Learning from past planning experiences...
With mega-events being relatively short events, their legacies are intended to be the return on investment. By investigating previous mega-event host cities and their legacies – Barcelona(1992), Athens(2004), London(2012) and Doha (2006), we devised a spatial framework for assisting the success of legacy planning. Parameters included:
Local and Global Spatial Accessibility – or how well are venues connected through the movement network to other parts of the city, near and far.
Multi-modal Accessibility – or how well the venues are connected by street & public transport, including the access to different means of public transport in different directions.
Spatial Embeddedness – the relationship between the venue and its surroundings.
Severance – Physical barriers to free pedestrian movement, including motorways, water bodies, railway lines & fences.

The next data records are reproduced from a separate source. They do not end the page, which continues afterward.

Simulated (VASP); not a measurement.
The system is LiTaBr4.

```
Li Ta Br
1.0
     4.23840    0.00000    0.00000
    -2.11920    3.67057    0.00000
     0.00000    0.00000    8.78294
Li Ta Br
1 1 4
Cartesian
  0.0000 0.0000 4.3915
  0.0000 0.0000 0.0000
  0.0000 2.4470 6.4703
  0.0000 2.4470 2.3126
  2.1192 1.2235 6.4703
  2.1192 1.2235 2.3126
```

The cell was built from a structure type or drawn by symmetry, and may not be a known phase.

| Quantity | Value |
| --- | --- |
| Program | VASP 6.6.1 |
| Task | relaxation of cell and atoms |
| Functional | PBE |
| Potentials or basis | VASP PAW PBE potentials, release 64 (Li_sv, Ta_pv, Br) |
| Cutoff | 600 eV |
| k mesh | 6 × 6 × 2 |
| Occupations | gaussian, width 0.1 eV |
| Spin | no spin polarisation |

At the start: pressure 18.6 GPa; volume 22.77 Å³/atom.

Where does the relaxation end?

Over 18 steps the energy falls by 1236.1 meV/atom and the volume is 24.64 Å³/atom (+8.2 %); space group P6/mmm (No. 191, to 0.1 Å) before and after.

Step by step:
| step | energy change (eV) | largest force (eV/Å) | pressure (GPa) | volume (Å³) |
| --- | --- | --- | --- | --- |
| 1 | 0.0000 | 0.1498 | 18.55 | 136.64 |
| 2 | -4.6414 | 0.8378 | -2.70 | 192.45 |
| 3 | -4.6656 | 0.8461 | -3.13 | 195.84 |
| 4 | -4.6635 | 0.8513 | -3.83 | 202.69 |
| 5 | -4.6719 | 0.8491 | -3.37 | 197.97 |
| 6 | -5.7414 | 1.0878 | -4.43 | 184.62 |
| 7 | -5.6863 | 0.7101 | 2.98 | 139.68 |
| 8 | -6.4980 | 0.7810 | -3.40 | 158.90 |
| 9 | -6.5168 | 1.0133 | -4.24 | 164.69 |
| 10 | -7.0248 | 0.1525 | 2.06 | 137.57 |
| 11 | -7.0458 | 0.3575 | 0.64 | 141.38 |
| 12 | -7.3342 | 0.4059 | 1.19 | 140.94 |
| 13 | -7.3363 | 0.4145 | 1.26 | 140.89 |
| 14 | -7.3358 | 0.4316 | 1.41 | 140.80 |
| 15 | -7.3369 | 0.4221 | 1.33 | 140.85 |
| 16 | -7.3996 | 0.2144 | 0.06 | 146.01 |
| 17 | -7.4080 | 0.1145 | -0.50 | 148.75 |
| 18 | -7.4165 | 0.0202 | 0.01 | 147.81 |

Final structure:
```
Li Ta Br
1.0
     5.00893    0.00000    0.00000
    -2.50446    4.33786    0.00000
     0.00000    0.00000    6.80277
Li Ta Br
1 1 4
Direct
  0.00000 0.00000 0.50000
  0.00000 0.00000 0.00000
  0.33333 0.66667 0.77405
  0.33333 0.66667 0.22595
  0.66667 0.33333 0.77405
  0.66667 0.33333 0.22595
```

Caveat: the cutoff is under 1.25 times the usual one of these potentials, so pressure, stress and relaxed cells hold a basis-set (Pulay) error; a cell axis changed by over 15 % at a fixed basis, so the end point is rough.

... to plan for successful legacies for Doha
These spatial attributes are then tested in the case of the venues for the FIFA World Cup 2022 to identify the potential legacy outcomes. Stadiums located in already well-functioning parts of the city are expected to have more successful legacies. Since they are well-embedded into the fabric of the city, they are able to capitalise on the existing movement through the street network. On the other hand, venues situated at the edge of the city are not as well-connected putting them at a spatial disadvantage with less opportunities for a sustainable socio-economic mix.
Legacies of venues also need to respond to the affordances of the spatial network. Venues with high local accessibility but low global accessibility, have the potential to resurrect as local centers after the event.